MIAMI: Florida won’t be getting hit with massive blankets of snow and ice like the rest of the US, but even frosty windshields and a few flurries can feel like Antarctica to people with permanent sandal tans.
The Midwest and South have been getting major winter storms for several days, and a giant cyclone forecast in the Atlantic Ocean is expected to pull that cold weather east as a powerful blizzard this weekend. The worst seems to be heading toward the Carolinas, but the Sunshine State’s humans, animals and even plants are preparing for winter weather.
Florida could experience record cold
Ana Torres-Vazquez, a forecaster with the National Weather Service in Miami, said a cold front earlier this week has already caused temperatures to dip some, but the region could experience record-setting cold this weekend.

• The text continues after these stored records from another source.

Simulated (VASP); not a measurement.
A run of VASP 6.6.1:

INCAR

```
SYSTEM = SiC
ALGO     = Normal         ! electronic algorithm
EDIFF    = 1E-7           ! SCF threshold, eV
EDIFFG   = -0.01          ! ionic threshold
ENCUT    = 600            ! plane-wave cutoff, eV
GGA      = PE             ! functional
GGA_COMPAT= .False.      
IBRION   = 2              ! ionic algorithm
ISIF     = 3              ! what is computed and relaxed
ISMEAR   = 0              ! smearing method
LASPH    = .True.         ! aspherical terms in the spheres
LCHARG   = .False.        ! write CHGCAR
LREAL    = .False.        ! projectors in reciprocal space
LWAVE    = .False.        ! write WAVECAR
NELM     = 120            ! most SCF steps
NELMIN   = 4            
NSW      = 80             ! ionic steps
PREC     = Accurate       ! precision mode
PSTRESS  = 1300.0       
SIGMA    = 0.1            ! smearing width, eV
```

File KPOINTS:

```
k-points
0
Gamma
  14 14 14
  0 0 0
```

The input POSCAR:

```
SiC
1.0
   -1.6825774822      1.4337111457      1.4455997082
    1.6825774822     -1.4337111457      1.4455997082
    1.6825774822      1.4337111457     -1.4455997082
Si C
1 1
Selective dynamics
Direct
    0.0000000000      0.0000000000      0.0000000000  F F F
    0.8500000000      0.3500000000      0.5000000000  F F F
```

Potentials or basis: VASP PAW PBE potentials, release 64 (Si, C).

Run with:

“It looks like temperatures across South Florida are dipping into the 30s (Fahrenheit) for most of the metro area and maybe into the 20s for areas near Lake Okeechobee,” Torres-Vazquez said. “And then the windchill could make those temperatures feel even cooler.”
Residents of South Florida are less likely to have heavy coats and other winter clothes, so Torres-Vazquez said it’s important to layer up lighter clothing and limit time spent outside.
Moving north, Tony Hurt, a National Weather Service forecaster for the Tampa Bay area, said there’s a 10 to 20 percent chance of snowfall in that region this weekend.
“Most likely if there’s any snow that does actually materialize, it’ll be primarily in the form of flurries, no accumulations,” Hurt said.
The last two times the area got snow was flurries in January 2010 and December 1989. The record for snowfall was in January 1977, with 2 inches (5 centimeters) of snow about 20 miles (32 kilometers) east of Tampa.
Despite the possibility of snow, Tampa will host the annual Gasparilla Pirate Fest on Saturday. And on Sunday, the Tampa Bay Lightning are set to host the Boston Bruins for an outdoor NHL game at the Tampa Bay Buccaneers’ home NFL stadium.
Few tourists visiting Florida will be swimming in the ocean or laying out on sunny beaches this weekend, but many attractions will remain open. Most of Walt Disney World and Universal Orlando will operate normally, though their water parks will be closed. Most of the state’s zoos and animal parks will also remain open while keepers take steps to protect the inhabitants.
Zoo keepers working to keep animals safe and warm
Zoo Miami spokesman Ron Magill said keepers have been setting up heaters and moving reptiles and smaller mammals to indoor enclosures, while primates like chimpanzees and orangutans are given blankets to keep themselves warm. Big cats and large hoofed animals generally do well in colder temperatures and don’t require much assistance from keepers.
“It can be invigorating for animals like the tiger, so they’ll actually become more active,” Magill said.
Outside the safety of the zoo, Florida’s native wildlife has evolved and learned to survive occasional cold snaps, though casualties will still occur, Magill said. Manatees, for example, have spent decades congregating at the warm-water outflows of about a dozen power plants around Florida.
But invasive, nonnative animals like iguanas and other exotic reptiles will suffer the most, Magill said. Iguanas in South Florida famously enter a torpid state during cold periods and even fall out of trees. They usually wake up when the temperature increases, but many will die after more than a day of extreme cold.
“At the end of the day, they don’t belong here, and that might be nature’s way of trying to clean that up a little bit,” Magill said. “That is a part of natural selection.”
Protecting crops is a priority for farmers
Florida’s agriculture industry is also bracing for the cold. Farmers are working to safeguard their crops as winter harvest continues and spring planting begins in some areas, Florida Fruit & Vegetable Association spokeswoman Christina Morton said.
“Preparations vary by crop and include harvesting and planting ahead of the freeze, increasing water levels in ditches, using overhead irrigation, and, in some cases, deploying helicopters to protect sensitive fields,” Morton said.
The Florida deep freeze comes as the arctic blast from Canada also spreads into southern states where thousands of people remain without power to heat their homes, and people in mid-Atlantic states prepare for possible blizzard conditions as a new storm is expected to churn along the East Coast.
Temperatures in hard-hit northern Mississippi will feel as cold as minus 5 degrees Fahrenheit (minus 21 degrees Celsius) when the expected strong winds are factored in, National Weather Service forecasters say. People in a large part of the southeastern US were under a variety of alerts warning of extremely cold weather on the way.
The storm expected to hit the Eastern Seaboard has prompted more warnings in the Carolinas and nearby states. That storm is expected to bring heavy snow and strong winds, which could create “dangerous, near-blizzard conditions,” the weather service warned.